A land surveyor ultimately measures the earth using three parameters: distance, direction, and elevation. The industry has come a long way since twelve-man crews pulling chains across the prairies. Technology allows a two-man field crew exponential productivity and accuracy.
An electronic distance measurer (EDM) and data collector are now considered conventional equipment. They are used when a line of sight is available and sub-hundredth accuracy is required. The growing trend today is Robotic EDM, allowing a one-person crew to survey accurately without the need of an Instrument man.
Another breakthrough in the past 15 years is the use of global navigation satellite system (GNSS). This system works best when there is a clear view of the sky and sub-tenth accuracy is required. The most accurate GNSS setup is stationary, called static. The most convenient data collection setup is known as real time kinetic (RTK). Although mobile, it is not very accurate. When the two setups are combined, known as a base with a rover, GNSS becomes accurate and mobile.
By far, the most accurate piece of equipment a surveyor uses is a level. Although it is rarely used in horizontal measurement, it must be used to guarantee elevations. The curvature of the earth distorts vertical measurements in as little as 300 feet! Good practice, redundant readings, and data reduction will produce accurate elevations even miles from a known benchmark.

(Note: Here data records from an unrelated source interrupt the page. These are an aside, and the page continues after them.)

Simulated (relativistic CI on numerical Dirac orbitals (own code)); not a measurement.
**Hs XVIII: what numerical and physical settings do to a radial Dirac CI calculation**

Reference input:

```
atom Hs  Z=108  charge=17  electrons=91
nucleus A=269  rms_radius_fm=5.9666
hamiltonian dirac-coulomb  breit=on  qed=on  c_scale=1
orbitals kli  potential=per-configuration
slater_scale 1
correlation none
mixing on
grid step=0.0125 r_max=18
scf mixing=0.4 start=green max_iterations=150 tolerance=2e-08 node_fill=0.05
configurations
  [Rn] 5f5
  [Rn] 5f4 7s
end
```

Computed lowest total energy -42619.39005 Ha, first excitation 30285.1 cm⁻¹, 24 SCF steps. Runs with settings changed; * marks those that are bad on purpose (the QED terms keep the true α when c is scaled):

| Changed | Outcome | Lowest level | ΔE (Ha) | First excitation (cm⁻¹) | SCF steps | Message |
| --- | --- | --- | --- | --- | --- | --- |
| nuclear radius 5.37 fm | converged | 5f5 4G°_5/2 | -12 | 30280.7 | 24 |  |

The data collected in the field must be processed into maps or design plans. With the help of computer aided design (CAD), large amounts of data can be graphically represented to show contours and features and improvements and developments. Extra information, like text or an aerial photograph, can also be added.
The ability to integrate multiple formats of data into a user friendly platform is known as geographical information systems (GIS). Most municipals have their utility systems in this format. Most pipeline companies use aerial images with unit lines overlaid. Most appraisal districts integrate numerical data with parcel maps.
What might take 5 hours in the field to survey, might take 20 hours in the office to produce a legible map or plat.
Texas has a Metes and Bounds survey system, which means we measure boundaries. Measurement is always riddled with error and boundaries are left to interpretation. Engineering is a science, Law is left to the legal system, and Surveyors find themselves somewhere in between. That is why two surveyors often come to differing opinions, and both could be correct.
Legal research is the primary responsibility of a land surveyor. Deeds, unwritten conveyances, easements, testimony, adjacent property owners, and date of the original survey all play important roles in boundary location.
The only recourse to a surveyor’s opinion is through the state’s regulatory Board of Professional Land Surveying and a court of law. Often called as an expert witness, land surveyors do not make warranties or offer opinions as to matters of unwritten title, adverse possession, acquiescence, or estoppels.
The unique combination of outdoorsman, technician, and statesman are what makes land surveying a wonderful career. George Washington made his career as a surveyor before becoming an officer, along with two other presidents carved on Mt. Rushmore.
Most survey personnel have a rewarding career as technicians. Others, the combination of education and experience allow them to take the Fundamentals of Surveying test to become Surveyors in Training. After a lengthy apprenticeship, the state Board will vote on applicants to take a legal exam and an analytical exam. Upon completion, the once rodman with a machete is assigned a seal and can legally determine boundaries as a Registered Professional Land Surveyor.